While Chabad of Westport still hopes to move forward with plans for expansion at the property that once was home to Three Bears restaurant, at least one neighbor has concerns about the proposal.

Because of questions raised about the Chabad application for a range of variances for the project at 79 Newtown Turnpike, the hearing is being left open by the Zoning Board of Appeals until Sept. 8.

“The proposal before you this evening is to expand their program,” said Mel Barr, who represented the applicant at Tuesday night’s ZBA meeting. The congregation wants to build a larger sanctuary and create more classrooms.

The building will expand from 8,452 square feet to 11,595. Parking coverage on the lot will also increase by about 6,000 square feet to comply with the added capacity, from the current 64 spaces.

“What is going to be required now under this expansion plan is 104 spaces,” said Zoning Director Larry Bradley. Consequently, total coverage at the property will expand by 8,573 square feet, or 10 percent of total coverage on the site.

Along with the additional parking, the plan calls for closing off the east entryway and expanding the other driveway into a three-lane entrance.

Anthony Fuori, whose driveway is across from that entrance on Newtown Turnpike, told the ZBA that he has concerns about the plans.

“My main concern is the driveway,” he said. “I don’t understand why the existing driveway has to be closed. I live directly opposite the new driveway and I can tell you right now it’s a headache … with the congregation the way it is right now.”

“I can’t imagine what it’s going to be a like,” he said. “Right now it like living at the end of an (airport runway) … I can’t imagine with three lanes of traffic right in front of my house.”

Fuori also expressed concern about the installation of new lights along the road. “Is it going to be like living next to a stadium?” he said.

Fuori also said he was told by the fire marshal that two entrances to the property, as they currently stand, “would be better” — something Barr said he had no knowledge of.

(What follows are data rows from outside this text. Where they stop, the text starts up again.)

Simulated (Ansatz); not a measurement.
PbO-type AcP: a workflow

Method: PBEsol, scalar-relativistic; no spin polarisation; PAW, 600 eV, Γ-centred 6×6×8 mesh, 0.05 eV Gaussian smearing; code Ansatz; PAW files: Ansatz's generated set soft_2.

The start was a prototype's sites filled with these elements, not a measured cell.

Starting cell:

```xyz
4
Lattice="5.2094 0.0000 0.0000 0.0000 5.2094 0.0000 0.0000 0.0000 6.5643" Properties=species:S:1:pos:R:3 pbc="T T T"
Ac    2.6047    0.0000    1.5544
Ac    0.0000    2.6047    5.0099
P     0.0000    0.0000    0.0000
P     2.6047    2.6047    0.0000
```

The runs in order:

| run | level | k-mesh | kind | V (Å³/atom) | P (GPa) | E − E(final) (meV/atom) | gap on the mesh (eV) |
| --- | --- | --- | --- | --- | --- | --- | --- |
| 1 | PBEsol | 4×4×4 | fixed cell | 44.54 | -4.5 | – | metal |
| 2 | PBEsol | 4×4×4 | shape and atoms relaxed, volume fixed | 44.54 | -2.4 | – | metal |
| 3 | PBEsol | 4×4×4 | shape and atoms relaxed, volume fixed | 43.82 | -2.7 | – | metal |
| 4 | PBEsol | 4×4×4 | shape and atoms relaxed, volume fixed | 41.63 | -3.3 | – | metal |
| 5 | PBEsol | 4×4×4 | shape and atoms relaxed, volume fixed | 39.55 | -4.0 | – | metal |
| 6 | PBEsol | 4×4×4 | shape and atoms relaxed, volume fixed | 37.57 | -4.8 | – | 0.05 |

“I haven’t heard anything from the Fire Department about two would be better than one,” he said.

At the request of ZBA Chairman James Ezzes, the matter was left open for review. “There’s an awful lot of information,” he said, “and I think we all want to make a very educated decision.”

Bradley said the hearing would have to be left open in order to allow answers from town officials to be included in the case before a decision is made.

“I have an awful lot of questions,” Ezzes said.